Dr. Raina is a 2018 Terman Faculty Fellow. She was a co-recipient of the Best Demo Paper Award at VLSI 2022, the Best Student Paper Award at VLSI 2021, the IEEE Journal of Solid-State Circuits (JSSC) Best Paper Award in 2020, the Best Paper Award at MICRO 2019, and the Best Young Scientist Paper Award at ESSCIRC 2016. She has won the Sloan Research Fellowship in 2024, the National Science Foundation (NSF) CAREER Award in 2023, the Intel Rising Star Faculty Award in 2021, and the Hellman Faculty Scholar Award in 2019. She was the Program Chair of the IEEE Hot Chips in 2020. She serves as an Associate Editor for the IEEE Journal of Solid-State Circuits and IEEE Solid-State Circuits Letters.
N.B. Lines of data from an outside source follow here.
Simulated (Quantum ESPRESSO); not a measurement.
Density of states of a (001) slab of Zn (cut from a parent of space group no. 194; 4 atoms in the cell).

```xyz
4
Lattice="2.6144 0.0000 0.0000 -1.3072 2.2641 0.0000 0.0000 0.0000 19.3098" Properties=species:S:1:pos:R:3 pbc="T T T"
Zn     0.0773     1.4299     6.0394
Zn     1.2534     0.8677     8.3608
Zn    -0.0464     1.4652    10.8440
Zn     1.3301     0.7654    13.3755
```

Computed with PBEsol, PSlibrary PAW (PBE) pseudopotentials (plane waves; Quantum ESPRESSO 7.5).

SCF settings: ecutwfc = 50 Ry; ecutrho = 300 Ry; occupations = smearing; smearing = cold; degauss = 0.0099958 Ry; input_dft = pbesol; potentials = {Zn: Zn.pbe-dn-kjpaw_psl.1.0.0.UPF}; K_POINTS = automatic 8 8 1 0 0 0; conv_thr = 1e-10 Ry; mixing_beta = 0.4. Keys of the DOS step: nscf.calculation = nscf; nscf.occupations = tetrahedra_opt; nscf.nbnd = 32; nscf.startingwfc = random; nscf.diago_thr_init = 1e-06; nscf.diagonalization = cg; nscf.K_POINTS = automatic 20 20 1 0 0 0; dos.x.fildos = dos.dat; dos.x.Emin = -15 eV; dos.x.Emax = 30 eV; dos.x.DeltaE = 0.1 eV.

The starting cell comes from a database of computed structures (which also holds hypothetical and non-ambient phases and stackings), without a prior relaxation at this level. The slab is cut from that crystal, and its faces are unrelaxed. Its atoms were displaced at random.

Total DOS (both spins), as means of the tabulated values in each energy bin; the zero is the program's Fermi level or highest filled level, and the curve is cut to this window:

Kalhan Koul is an Electrical Engineering Ph.D. student at Stanford University supervised by Professor Priyanka Raina. He received a B.S. in Electrical Engineering Honors and a B.A. in Plan II Honors (Liberal Arts) from the University of Texas in 2018. His research interests are in reconfigurable accelerator architectures and agile hardware design.
Lenny Truong received his Ph.D. from Stanford University supervised by Professor Pat Hanrahan. His research interests lie at the intersection of programming languages, compilers, and hardware. Before Stanford, Lenny received his B.S. in Electrical Engineering and Computer Science from the University of California, Berkeley, where he conducted research on DSLs for parallel computing under the supervision of Professor Armando Fox. Lenny is now at SiFive continuing his work on improving hardware tools with an emphasis on generator verification.
Caleb Donovick is an unaffiliated scientist. He received a Ph.D. in Computer Science from Stanford University, where he was advised by Clark Barrett and Pat Hanrahan. His Ph.D. work focused on the intersection of programming languages, compilers, digital design, and formal methods. He is interested in developing flexible languages and libraries to aid designers with a focus on practical usability and formal correctness.
Maxwell Strange is an Electrical Engineering Ph.D. student at Stanford University supervised by Professor Mark Horowitz. He received a B.S. in Electrical and Computer Engineering and Computer Science from the University of Wisconsin - Madison in 2017. His research interests include domain-specific hardware architectures, hardware-software co-design, and embedded systems design.
Jackson Melchert is an Electrical Engineering Ph.D. student at Stanford University supervised by Professor Priyanka Raina. He received a B.S. in Electrical and Computer Engineering and Computer Science from the University of Wisconsin - Madison in 2019. Jack is broadly interested in optimizing configurable hardware to approach the performance and efficiency of application-specific accelerators.
Jeff Setter received his B.S. in Electrical and Computer Engineering from Cornell University, Ithaca, NY, USA, in 2015. He finished his Ph.D. in Electrical Engineering at Stanford University, Stanford, CA, USA, in 2023, where his dissertation topic focused on compiling Halide applications to reconfigurable accelerators. Jeff is currently working at Google on the compiler team for the machine learning accelerator on Pixel devices. His research interests include machine learning, image processing, compilers, hardware-software co-design, and domain-specific accelerators.
Olivia Hsu is a Computer Science Ph.D. student at Stanford University supervised by Professor Kunle Olukotun and Professor Fredrik Kjolstad. She received a B.S. in Electrical Engineering and Computer Science from the University of California, Berkeley in 2019. Olivia’s current research is on compiling and mapping sparse applications to accelerated computing systems, and her research interests broadly include accelerator architectures, programming systems, and domain-specific compilers. Her research has won a distinguished paper award at PLDI 2023.
Christopher Torng is an Assistant Professor in the Department of Electrical and Computer Engineering at the University of Southern California. Prior to his appointment, he was a postdoctoral researcher at Stanford University from 2019 to 2022 operating in the leadership of the Stanford AHA Agile Hardware Project, where he worked on creating high-performance and energy-efficient architectures for domain-specific hardware acceleration supported by an agile software-hardware co-design methodology. He received his Ph.D. degree from Cornell University in Electrical and Computer Engineering in 2019. He has over ten years of experience building complex digital SoCs as ASIC prototypes as well as new agile flow tools that have already supported tapeouts for at least 12 academic chips, implemented in technologies from 180nm to 12nm. His activities have resulted in his selection as a Rising Star in Computer Architecture by Georgia Tech as well as an IEEE MICRO Top Pick from Hot Chips.